Paul at Philippi
Luke in Acts 16 gives us the picture of Paul’s visit to the city of Philippi in response to a dream in which a man appeared asking him to come over to Macedonia, thus creating Philippi as the first beachhead for Paul on the European continent.
Philippi, named after himself by Philip, the father of Alexander the Great in 356 BC had in 168 BC become part of the Roman Empire. By the time of Paul’s arrival around 49AD, the city had a mixed population of Greeks and Romans.
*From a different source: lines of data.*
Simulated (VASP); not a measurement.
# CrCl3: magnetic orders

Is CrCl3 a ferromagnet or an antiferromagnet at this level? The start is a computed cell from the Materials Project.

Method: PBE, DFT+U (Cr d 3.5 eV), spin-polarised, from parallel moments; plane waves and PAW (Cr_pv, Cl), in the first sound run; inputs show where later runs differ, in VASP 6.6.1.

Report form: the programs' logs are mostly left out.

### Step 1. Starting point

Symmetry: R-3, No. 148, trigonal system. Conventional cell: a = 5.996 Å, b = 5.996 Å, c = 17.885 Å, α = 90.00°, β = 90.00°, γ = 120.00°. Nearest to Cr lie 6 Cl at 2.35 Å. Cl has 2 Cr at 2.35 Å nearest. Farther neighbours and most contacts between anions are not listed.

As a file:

After his arrival, Luke tells us that Paul went outside the city and there encountered a group of women among whom Lydia, possibly a convert to Judaism, but most probably a Gentile, sympathetic to Judaism becomes a pivotal figure for him in the Philippi mission. We know she was a wealthy woman in her right because Luke tells us that she was a dealer in purple cloth, the most expensive kind. After listening to Paul she and her whole household were baptized.
At Philippi, another powerful event took place with serious consequences for Paul and Silas when they encountered a slave girl possessed by a demonic ability to tell the future. They prayed for her deliverance and when the demon left her, so did her power to tell the future. This landed Paul and Silas in serious trouble with the girl’s owner. As a result, they were arrested and thrown into prison. While in prison an earthquake shattered the doors, but instead of fleeing Paul and Silas remained to share the gospel with the amazed and grateful jailor. He also was baptized. Having protested his Roman citizenship, Paul was released by the magistrates and returned to Lydia’s villa for the duration of the rest of his short stay in Philippi.
Paul’s authorship of Philippians is not the subject of serious dispute among Biblical scholars. Philippians is a letter or maybe a series of letters later edited into one, written while Paul was imprisoned, though the location of his imprisonment is debated. The main purpose of the letter seems to be to address discord among the Philippian Christians.
In Philippians 2:1-13 Paul pens words of such power and beauty that they became a universal hymn in the Early Church. Compared with the later philosophical complexities of the Nicene Creed, Paul encapsulates the essence of the Incarnation in words of poetic simplicity.
Paul implores the Philippians to be of the same mind and to ensure that their common mind reflects the values and attitudes displayed by Jesus. On the face of it, it’s a simple enough request. Simple statements are often the most open to widely differing interpretations.
The problem addressed
Even in Paul’s world, there existed news and fake news. Who were the Philippians to listen to? Who were they to believe – Paul or the teaching of the Judaizes – Christian missionaries who preached gentile conformity to the Law of Moses?
Interestingly, Paul does not assert his doctrine over that of the false teachers. At least in this instance, Paul seems to realize that no Philippian mind was likely to be changed through impassioned argument.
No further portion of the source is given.